Her sister Hannah followed her to Switzerland, but her goals were to learn agronomy, to be used when Jews were allowed to own land and be able to farm.  At the same time, she wanted women to be equal in all ways to men, so once in Palestine, she set up an agricultural school for women.  My grandmother embarked on her own to join her there, traveling by train to Oddessa where she saw the sea for the first time, then taking a boat that made stops in Istanbul and Alexandria.  

The agricultural school was in the north, and the story goes that their two beaus, both intellectuals, one a writer, the other a mathematician, rode to visit them one Saturday in a donkey cart to marry them.  My grandfather Avram was a mathematician, and he had followed her from Russia, already in love.  They eventually settled in Tel-Aviv, in what became a street in the center city, with a lemon tree in the back I still remember.  Avram became a high school math teacher, and the parent who cooked and took care of the daily household after school.  Leah decided that agronomy might not be so practical for women who were the caretakers of the next generation, so she set up craft cooperatives, where they could learn a craft and have a place to sell what they could produce from home. She organized rescue efforts during the war, as Jews jumped off boats off the coast (see Exodus).

What I remember is a grandmother who was victim to Parkinson’s, and the time we spent together I was given the job of throwing a big blue ball for her to catch and throw back to me.  Her eyes never seemed to leave me but even so she managed to catch the ball.

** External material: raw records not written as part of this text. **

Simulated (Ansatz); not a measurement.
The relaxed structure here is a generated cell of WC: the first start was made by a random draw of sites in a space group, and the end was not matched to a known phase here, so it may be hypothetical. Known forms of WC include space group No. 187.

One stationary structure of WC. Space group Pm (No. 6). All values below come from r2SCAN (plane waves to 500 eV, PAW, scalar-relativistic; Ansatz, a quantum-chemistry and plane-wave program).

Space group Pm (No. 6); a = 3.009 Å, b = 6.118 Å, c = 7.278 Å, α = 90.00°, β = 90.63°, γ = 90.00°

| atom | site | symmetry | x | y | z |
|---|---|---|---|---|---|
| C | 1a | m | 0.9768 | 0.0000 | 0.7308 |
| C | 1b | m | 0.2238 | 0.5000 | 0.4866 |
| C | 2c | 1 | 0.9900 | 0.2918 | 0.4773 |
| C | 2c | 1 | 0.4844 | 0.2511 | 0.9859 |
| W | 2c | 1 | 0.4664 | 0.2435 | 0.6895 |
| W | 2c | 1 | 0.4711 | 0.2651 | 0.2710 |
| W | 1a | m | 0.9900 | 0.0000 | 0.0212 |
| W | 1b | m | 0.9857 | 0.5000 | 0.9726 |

My grandfather, as soon as I arrived, would quiz me to check my arithmetic skills.  He kept a ledger where every household expense, down to the grush (cent), was accounted for. But he would also write poetry, a book that was published before he died and that I cannot read, filled with poems to his beloved Leah.

 

4 comments:

  1. This family is endlessly fascinating. Such a rich tapestry, expertly woven.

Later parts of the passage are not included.